This paper exploits rich semantics in AMR graph to enhance message passing in relation classification of an IE system. They align entities and events to AMR nodes then use Graph Attention Networks to perform message passing. During decoding, they follow the top-down order of the AMR instead of the conventional word order.
Comments
- It’s fundamentally wrong to assume an alignment of word to AMR nodes since AMR is NOT designed that way!
- The title and introduction is a clickbait. Using an AMR only improves the relation classification part. Their entity/event extraction part is not improved at all. I hope this limitation is clearly stated but I did not see it anywhere.
Rating
- 5: Transformative: This paper is likely to change our field. It should be considered for a best paper award.
- 4.5: Exciting: It changed my thinking on this topic. I would fight for it to be accepted.
- 4: Strong: I learned a lot from it. I would like to see it accepted.
- 3.5: Leaning positive: It can be accepted more or less in its current form. However, the work it describes is not particularly exciting and/or inspiring, so it will not be a big loss if people don’t see it in this conference.
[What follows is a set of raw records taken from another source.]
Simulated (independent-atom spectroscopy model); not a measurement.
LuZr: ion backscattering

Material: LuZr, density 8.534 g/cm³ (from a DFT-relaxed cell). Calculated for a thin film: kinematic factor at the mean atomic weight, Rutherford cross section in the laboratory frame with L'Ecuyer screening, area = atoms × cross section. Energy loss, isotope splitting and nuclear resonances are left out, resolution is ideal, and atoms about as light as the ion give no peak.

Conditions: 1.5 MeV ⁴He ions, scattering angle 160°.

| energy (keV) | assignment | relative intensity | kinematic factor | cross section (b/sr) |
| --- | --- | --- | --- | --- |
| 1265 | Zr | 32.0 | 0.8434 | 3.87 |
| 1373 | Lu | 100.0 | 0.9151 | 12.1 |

- 3: Ambivalent: It has merits (e.g., it reports state-of-the-art results, the idea is nice), but there are key weaknesses (e.g., I didn’t learn much from it, evaluation is not convincing, it describes incremental work). I believe it can significantly benefit from another round of revision, but I won’t object to accepting it if my co-reviewers are willing to champion it.
- 2.5: Leaning negative: I am leaning towards rejection, but I can be persuaded if my co-reviewers think otherwise.
- 2: Mediocre: I would rather not see it in the conference.
- 1.5: Weak: I am pretty confident that it should be rejected.
- 1: Poor: I would fight to have it rejected.